Virtual Speaker Series - American Women and the Fight for Equality: 1920-2020
11:00 AM to 12:00 PM
Who can attend
Limited capacity: Registration Closed
American Women and the Fight for Equality: 1920-2020
Speaker: Elisabeth Griffith
The 19th Amendment was an incomplete victory. Black and white women fought hard for voting rights and doubled the number of eligible voters, but the amendment did not enfranchise all women, or even protect the rights of those women who could vote. A century later, women are still grappling with how to use the vote and their political power to expand civil rights, confront racial violence, improve maternal health, advance educational and employment opportunities, and secure reproductive rights. In her book, Formidable: American Women and the Fight for Equality: 1920-2020, Dr. Elisabeth Griffith recounts the roles of Black and White women as change agents and social justice activists and chronicles their efforts to advance sometimes competing causes.

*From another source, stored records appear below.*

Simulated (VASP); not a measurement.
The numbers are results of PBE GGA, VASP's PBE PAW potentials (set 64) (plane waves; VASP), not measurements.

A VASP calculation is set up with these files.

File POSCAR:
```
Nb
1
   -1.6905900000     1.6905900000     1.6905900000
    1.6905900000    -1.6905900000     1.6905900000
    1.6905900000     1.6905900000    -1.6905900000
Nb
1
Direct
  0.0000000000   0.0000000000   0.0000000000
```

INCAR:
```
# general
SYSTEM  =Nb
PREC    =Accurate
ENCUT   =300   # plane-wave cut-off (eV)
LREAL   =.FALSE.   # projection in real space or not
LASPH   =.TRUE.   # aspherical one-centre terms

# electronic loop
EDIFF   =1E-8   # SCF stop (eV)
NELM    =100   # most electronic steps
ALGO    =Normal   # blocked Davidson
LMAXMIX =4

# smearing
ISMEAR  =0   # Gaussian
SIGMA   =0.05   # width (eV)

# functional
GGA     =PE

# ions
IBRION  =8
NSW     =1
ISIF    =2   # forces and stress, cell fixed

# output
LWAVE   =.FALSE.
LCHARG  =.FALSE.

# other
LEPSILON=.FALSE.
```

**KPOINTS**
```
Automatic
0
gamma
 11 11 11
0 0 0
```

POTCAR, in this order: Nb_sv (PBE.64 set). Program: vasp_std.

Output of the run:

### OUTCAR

Dr. Elisabeth Griffith is an author, activist, academic, historian, and authority on women’s lives, past and present. Her biography of Elizabeth Cady Stanton, In Her Own Right, was named “one of the 15 best books of 1984” and “one of the best books of the century” by the editors of The New York Times Book Review and “one of the five best books on women’s history” by the Wall Street Journal in 2009. In March 2020, Oprah magazine recommended it for women’s history month reading. It inspired Ken Burns’ PBS documentary, Not for Ourselves Alone, on which she served as a consultant.
Dr. Griffith earned her doctorate in history from The American University, a master’s degree from The Johns Hopkins University, and a BA with honors in history from Wellesley College. In 1977 she was a Kennedy Fellow at the Institute of Politics at Harvard and in 2001 a Klingenstein Fellow at Teachers College, Columbia University. Elected to the Society of American Historians, she is listed in the Directory of American Scholars.
Dr. Griffith has spent her career working for women’s rights as an activist and an academic, teaching women’s history at the secondary and college level and serving as the head of a girls’ school. She has written for the New York Times and the Washington Post and currently teaches courses in women’s history at the Smithsonian Associates and Politics & Prose.